The Mountbattens: Their Lives and Loves
Andrew Lownie
Harper Collins,
490 pages, Rs 699
Lord Louis Mountbatten was a member of the British royal family. That got him many jobs which he didn’t perhaps deserve fully. In the end it also got him blown up when a bomb went off on his boat in 1979. He didn’t deserve that either.
But he lived a good life. The royal connection also got him many good jobs, including that of Supreme Commander of Allied Forces in the East during World War II. He was just 43.
Churchill wasn’t keen but eventually went along. He may have wanted to send him very far away. In any case, the Americans were calling the shots by then. Dickie couldn’t do much harm.
Another job that he wasn’t quite suited for was that of the last Viceroy of India. He made a monumental mess. According to one historian, he hurried up the independence of India because he wanted to get back to London quickly so that he would be in the running for heading all British forces. That haste is what led to the partition mess.
Mr Lownie is very sympathetic to his subject. There is negligible detail. So the reader comes away thinking of old Dickie as what they call good man the lalten in Punjab.
This book, whose major strength is its enormous bibliography, tells many stories. Many of them are well known but a few are not. Thus not many people know that Mountbatten was in charge of the disastrous Anglo-Canadian raid on the port of Dieppe in German occupied France.
It wasn’t a great idea to start with, and Mountbatten knew that it wouldn’t work. It was more of a political statement rather than a military one.
Given the various hurdles that Mr Lownie lists, it shouldn’t have happened. But “Mountbatten, naturally impatient and over-confident took the decision to proceed with the operation…”.
But Mountbatten, says Mr Lownie, had a crack PR team, with no less than Daryl F Zanuck on it, and managed not to get associated with it in the public mind. This despite the fact that people always tend to associate failure with specific people.
So the confusion over who screwed up still continues. But the fact remains: He was in charge and should have stopped it after realising that it wasn’t going to succeed. This was Dickie all over.
It’s also, as we know, very similar to the way Indians think of him as not being responsible for partition. In the hierarchy of those who get blamed, he comes last.
His own report on it is a masterpiece of the technique of how to distance yourself. Indeed had it not been for the official record available in the Transfer of Power volumes, it might well have become the only record.
What Mountbatten’s contribution in Asia was is still unclear. Mr Lownie attributes many things to him like energy, coordination, teamwork etc, but specifically? Nothing or not much.
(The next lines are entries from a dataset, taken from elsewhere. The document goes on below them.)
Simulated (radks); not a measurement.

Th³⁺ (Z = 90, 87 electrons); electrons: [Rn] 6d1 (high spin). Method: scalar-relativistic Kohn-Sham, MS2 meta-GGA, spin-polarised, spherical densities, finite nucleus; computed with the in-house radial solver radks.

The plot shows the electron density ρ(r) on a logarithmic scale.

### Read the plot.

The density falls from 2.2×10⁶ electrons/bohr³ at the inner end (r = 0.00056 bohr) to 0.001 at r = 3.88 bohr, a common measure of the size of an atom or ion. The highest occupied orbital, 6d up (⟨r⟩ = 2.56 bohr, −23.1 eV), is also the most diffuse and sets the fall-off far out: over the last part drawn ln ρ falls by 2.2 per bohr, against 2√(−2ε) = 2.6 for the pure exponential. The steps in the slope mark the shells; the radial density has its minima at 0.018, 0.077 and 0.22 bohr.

Mercifully this book is not entirely about all that, at least not much. It’s also about his — and his wife’s — personal life. Both were very colourful. In his preface the author quotes Mountbatten as saying, “Edwina and I spent all our married lives getting into other people’s beds.” Right.
Very early on in their marriage they agreed not to insist on marital fidelity. After that it was all smooth sailing. But even there the details are absent. Who had greater success, for example? The men usually draw the short straw so it would have been interesting to know who manages to get into more beds.
Edwina’s affair, if it was fully that, seemed to hurt. Mr Lownie says at one point she may even have considered divorce but she didn’t really want it. Life was very nice with Mountbatten and anyway by the mid-1950s the ardour has cooled considerably. They weren’t writing as often and after 1955 or so the annual visits also tapered off. But while it lasted it was very intense, even if Nehru wasn’t very loyal.
Mr Lownie says on page 268 that “Nehru was deeply attractive to women and had many lovers”. He lists four of them.
But he is careful not to sound judgemental. But by every token it was inexcusable behaviour for a prime minister. No gloss is possible.
One last nugget. Mr Lownie says when Jinnah was given some letters from Edwina to Nehru, he returned them saying he “had no wish to capitalise on them”.